Wolfgang (Wolfgang Chronicles Book 1), by F.D. Gross

Seven stars

First and foremost, a large thank you to F. D Gross for providing me with a copy of this publication, which allows me to provide you with an unbiased review.

Having been asked by the writer to read through this book, I gladly took the opportunity to do so, waiting for the ‘ghoulish’ time to approach, when I would inundate myself with other tales of a similar nature. Lord Tenor Alvadine Wolfgang is a heroic vampire hunter like no other. Armed with all the tools of the trade, Wolfgang sets out to slay Lord Egleaseon, a powerful vampire. Completing the task, Wolfgang can only hope that peace has finally been established in the area. Fast-forward sixteen years and Wolfgang has started a family, including his lovely wife, Diana, and son, Dorian. When he returns from one of his missions, Wolfgang is stunned to see his house in flames and Diana clinging to life. Worst of all, Dorian is nowhere to be found, presumably kidnapped. Wolfgang sets out to locate his son, crossing paths with many ghoulish beings. With nothing to live for if Dorian cannot be saved, Wolfgang will stop at nothing and shed copious amounts of blood to track down the fiendish individual who captured his son. As he follows the path that may lead him towards Dorian, Wolfgang discovers a plot to deceive him that has been years in the making. With this knowledge, there are even fewer he can trust during his time of need. Gross does well to lay the groundwork for this series, sure to pique the interest of readers who enjoy vampires and their associated slayers.

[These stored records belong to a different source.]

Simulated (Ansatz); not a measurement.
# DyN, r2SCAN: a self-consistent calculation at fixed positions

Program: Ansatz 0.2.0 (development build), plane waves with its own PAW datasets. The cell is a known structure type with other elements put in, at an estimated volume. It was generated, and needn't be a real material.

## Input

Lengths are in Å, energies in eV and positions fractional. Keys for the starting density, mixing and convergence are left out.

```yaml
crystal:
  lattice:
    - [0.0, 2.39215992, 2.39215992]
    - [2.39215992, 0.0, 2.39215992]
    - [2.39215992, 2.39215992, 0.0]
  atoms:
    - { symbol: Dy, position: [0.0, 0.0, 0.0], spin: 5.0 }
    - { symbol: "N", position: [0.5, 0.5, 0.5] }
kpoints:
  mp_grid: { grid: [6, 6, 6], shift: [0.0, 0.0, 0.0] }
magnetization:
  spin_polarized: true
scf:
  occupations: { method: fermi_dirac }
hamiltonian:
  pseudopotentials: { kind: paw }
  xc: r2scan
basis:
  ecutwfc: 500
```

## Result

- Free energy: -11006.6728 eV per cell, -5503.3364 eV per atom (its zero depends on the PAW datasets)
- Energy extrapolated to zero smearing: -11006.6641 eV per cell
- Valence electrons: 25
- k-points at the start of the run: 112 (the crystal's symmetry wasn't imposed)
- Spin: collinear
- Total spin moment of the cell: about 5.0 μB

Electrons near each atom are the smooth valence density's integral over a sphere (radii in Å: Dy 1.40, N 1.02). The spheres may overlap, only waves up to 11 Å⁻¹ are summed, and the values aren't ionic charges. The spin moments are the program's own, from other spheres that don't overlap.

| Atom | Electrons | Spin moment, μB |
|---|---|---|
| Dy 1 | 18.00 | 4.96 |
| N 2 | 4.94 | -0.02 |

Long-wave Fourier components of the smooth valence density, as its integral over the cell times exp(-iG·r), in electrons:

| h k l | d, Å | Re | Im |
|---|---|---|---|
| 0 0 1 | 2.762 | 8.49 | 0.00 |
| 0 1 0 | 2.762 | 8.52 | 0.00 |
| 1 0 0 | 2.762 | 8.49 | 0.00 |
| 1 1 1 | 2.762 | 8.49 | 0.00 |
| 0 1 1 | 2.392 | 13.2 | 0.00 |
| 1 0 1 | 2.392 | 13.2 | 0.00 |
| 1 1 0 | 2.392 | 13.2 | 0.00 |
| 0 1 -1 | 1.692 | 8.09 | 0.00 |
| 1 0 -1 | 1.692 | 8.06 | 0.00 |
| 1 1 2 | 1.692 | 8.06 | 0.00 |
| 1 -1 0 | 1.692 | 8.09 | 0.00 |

I agreed to take the gamble and try this book, in hopes that it would prepare me for the season. While I admit that this is not a genre I read regularly, or really find a passionate connection to, Gross has done well painting a literary picture that is sure to keep those who love vampires keenly interested. Wolfgang appears to be one of those men who have the brains and brawn, particularly when it comes to slaying bloodsucking monsters. His love of killing seems only to be eclipsed by his passion for family, though that foundation is all but gone now. Using numerous tools at his disposal, Wolfgang sets out to rid the world of evil, one creature at a time, but his motivation is quite specific. How he will evolve in the novels to come remains to be seen, but Gross has much that he can do, given the time to develop this character. The other secondary characters serve a decent purpose, including the creatures he encounters on his mission, though I admit they held little interest for me. The plot is decent and the narrative pushes forward at a decent pace, even if I was not fully enthralled by the content. While the book was not up my alley, I can recognize great work and Gross surely has much to offer those who love a good vampire hunter. While no Stoker, he is surely an author to be noticed with a series worth the curious reader’s time.

Kudos, Mr. Gross, for an excellent effort. I may not rush out to continue the series, but I hope many will, enjoying each twist along the way!